Richard Land offers qualified opposition to beating people to death

Richard Land offers qualified opposition to beating people to death December 9, 2011

In response to Secretary of State Hillary Clinton’s speech on human rights Tuesday, Richard Land, ethics czar for the Southern Baptist Vatican, said:

I certainly don’t believe homosexuals or anyone else should be flogged or put to death for their sexual sins. However …

Wait. Stop. Before you go on, Richard Land, are you sure you want to do that?

Here’s what you just said:

I certainly don’t believe homosexuals or anyone else should be flogged or put to death.

Is that really the sort of thing you want to follow with a “however …”?

There are only two possible directions such a “however” might lead.

The first would be a total non sequitur — something wholly unrelated, such as: “I certainly don’t believe homosexuals or anyone else should be flogged or put to death. However, I’m also fond of pancakes.” A statement like that might be confusing or it might make you look silly, but morally and ethically it’s mostly harmless.

The second possibility, however, is far from harmless. The second possibility is that you’re about to follow that however with some qualification or limitation or reservation about the statement that precedes it. Let’s look at that statement again:

I certainly don’t believe homosexuals or anyone else should be flogged or put to death.

Do you think that needs to be qualified? Or limited? Do you really want to suggest that you have reservations about saying such a thing? Might it not be a Good Thing, for once, just to go on the record as being firmly against beating people to death and to say so without hemming and hawing and trying to however your way into a bit of wiggle room should the occasion arise in which you think beating people to death might be something you’d like to do?

Because that’s the only conclusion the rest of us can draw from a qualifying “however” here. If you can’t just say “beating people to death is wrong” without offering caveats and loopholes, then the rest of us will suspect that you’ve got a hankering to beat someone to death.

Where a non sequitur about pancakes will make you look silly, a qualification or limitation will make you look depraved.

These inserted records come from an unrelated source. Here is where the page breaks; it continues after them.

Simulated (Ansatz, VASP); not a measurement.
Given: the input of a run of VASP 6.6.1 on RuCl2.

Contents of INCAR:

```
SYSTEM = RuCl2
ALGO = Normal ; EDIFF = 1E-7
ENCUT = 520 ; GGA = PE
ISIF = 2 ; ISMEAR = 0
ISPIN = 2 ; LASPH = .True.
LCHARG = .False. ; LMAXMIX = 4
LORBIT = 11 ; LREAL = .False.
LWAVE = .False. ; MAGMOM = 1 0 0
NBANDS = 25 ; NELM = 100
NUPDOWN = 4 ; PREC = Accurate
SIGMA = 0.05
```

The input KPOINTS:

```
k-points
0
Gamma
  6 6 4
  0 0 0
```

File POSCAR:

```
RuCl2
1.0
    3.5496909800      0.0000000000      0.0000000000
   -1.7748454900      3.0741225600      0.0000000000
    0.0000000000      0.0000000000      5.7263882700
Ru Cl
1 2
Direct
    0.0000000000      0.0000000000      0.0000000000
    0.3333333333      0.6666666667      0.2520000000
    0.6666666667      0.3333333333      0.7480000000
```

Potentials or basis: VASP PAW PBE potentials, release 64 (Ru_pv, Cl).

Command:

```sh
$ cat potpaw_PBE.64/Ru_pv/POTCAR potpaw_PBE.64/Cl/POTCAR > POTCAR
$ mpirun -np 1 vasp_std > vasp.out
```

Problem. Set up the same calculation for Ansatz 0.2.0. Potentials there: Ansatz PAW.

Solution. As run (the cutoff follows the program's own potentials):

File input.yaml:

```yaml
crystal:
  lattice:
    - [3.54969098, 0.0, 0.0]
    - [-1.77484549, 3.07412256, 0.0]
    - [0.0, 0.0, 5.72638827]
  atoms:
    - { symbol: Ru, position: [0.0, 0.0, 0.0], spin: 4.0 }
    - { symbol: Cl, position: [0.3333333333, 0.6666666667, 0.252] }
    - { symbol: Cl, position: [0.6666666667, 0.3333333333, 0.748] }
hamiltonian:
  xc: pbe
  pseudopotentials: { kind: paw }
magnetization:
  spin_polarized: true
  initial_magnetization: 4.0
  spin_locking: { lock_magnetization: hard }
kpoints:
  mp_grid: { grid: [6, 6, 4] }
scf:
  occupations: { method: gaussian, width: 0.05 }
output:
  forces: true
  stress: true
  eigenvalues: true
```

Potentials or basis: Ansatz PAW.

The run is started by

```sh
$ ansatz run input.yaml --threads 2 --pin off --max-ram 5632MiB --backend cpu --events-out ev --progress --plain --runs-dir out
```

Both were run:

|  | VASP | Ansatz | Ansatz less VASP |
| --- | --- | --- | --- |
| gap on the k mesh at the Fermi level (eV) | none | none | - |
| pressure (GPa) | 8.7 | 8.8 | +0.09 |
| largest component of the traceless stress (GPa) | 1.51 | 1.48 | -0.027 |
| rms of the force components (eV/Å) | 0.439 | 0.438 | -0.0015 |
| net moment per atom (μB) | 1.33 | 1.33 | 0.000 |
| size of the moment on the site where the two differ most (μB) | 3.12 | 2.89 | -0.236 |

In any case, I’m too late here to stop Richard Land from however-ing himself into a moral hole, so let’s just see what he had to say in full:

I certainly don’t believe homosexuals or anyone else should be flogged or put to death. However, I don’t believe homosexuals should receive special treatment over and above anyone else either.

Hmm. I said there were only two possibilities, and Land seems to have chosen both of them.

His non-sequitur about “special treatment over and above anyone else” doesn’t make any more sense than if he had started talking about pancakes. But at the same time he seems to think it offers some kind of qualification or limitation to his previous statement.

He winds up looking both silly and depraved.